Brancaccio: So wait so the local production of it’s always going to be “Annie” and everyone’s got the headset mics so they’re little Taylor Swifts, they might not be able to use that equipment anymore?
Zweig: That is correct. So I got tipped off to the issue because my kids are in a theater program and the director of the program sent out sort of this panicked e-mail saying we need to raise about $16,000 to get new microphones. Otherwise we run the risk of the microphones not working at upcoming performances. And I was like this sounds really strange. Now this is my beat, technology and culture, and I wasn’t familiar with this and I started digging into it. And you know as a person I was dismayed but as a writer I’m like “this is a huge story about really almost a de facto assault on the arts in our country.” When you tally up what the bill is going to be nationally for all these theaters to have to get new gear because it’s all going to be obsolete.
Brancaccio: Well we can find some schools where $16,000 is chump change but there are a lot of public schools [where] that is not a trivial amount of money.
Zweig: That’s right and I interviewed more than a dozen, probably two dozen at least, theater directors around the country from different schools and also community theaters. And the bill can run $20,000, $30,000, [or] $50,000 and most school boards first of all don’t even fund these programs to begin with. They’re entirely reliant on ticket sales generally and you know philanthropic gifts. But even when they do fund it a little bit the notion of a theater director asking for $40,000 for microphones is just kind of a non-starter.
Brancaccio: If you buy a robust system it’s going to be around a thousand dollars per headset rig?

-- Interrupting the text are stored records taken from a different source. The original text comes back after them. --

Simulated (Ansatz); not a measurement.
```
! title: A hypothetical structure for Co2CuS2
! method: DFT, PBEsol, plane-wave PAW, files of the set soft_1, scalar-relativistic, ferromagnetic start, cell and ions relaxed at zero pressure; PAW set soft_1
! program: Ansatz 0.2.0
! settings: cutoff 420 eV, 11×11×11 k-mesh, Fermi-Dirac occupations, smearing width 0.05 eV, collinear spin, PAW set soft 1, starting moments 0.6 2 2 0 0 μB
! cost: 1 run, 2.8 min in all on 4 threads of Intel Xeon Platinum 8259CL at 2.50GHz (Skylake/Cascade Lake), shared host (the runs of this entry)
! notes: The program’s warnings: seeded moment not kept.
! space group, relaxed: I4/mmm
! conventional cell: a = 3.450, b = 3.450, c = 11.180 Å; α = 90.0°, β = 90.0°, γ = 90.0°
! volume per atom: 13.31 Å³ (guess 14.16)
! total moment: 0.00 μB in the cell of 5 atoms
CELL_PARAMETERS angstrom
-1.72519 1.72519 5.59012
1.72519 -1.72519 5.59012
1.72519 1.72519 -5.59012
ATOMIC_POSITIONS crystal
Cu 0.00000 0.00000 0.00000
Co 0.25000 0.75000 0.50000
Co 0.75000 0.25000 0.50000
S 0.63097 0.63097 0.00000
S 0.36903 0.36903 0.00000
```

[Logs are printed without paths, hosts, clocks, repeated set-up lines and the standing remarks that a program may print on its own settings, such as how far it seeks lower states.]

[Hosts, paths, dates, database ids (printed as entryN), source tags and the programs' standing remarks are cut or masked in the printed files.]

Zweig: Yeah, they’re are around a thousand hours you can find some for a few hundred dollars less and there are plenty for much more …
Brancaccio: But the thing is you need more than one?
Zweig: Right. Again most high schools do musical theater and that requires you know 20 mics and again, the thing that’s strange about this is it sounds like kind of a silly trivial issue but to me what’s fascinating about this story is that this is one of these kind of … I wouldn’t even say it’s unintended. They knew this was going to happen and they just didn’t really care. That our government values certain uses of our electromagnetic spectrum for certain things over others. And the analogies I like to make because it’s like real estate and this is sort of like this case of electronic eminent domain except there’s no government recompense. Normally a government reimburses you for taking away your stuff. So when you’ve just spent $30,000 on equipment and they’re saying “oh by the way, you can’t use that anymore throw it out and buy all new stuff.” That’s the scenario we’re in for a lot of nonprofits and for profit companies around the country.
Brancaccio: All right, so if young Sally in her tour de force role as Annie in the musical “Annie” can’t use the frequency anymore, who bought the frequency? It’s a company.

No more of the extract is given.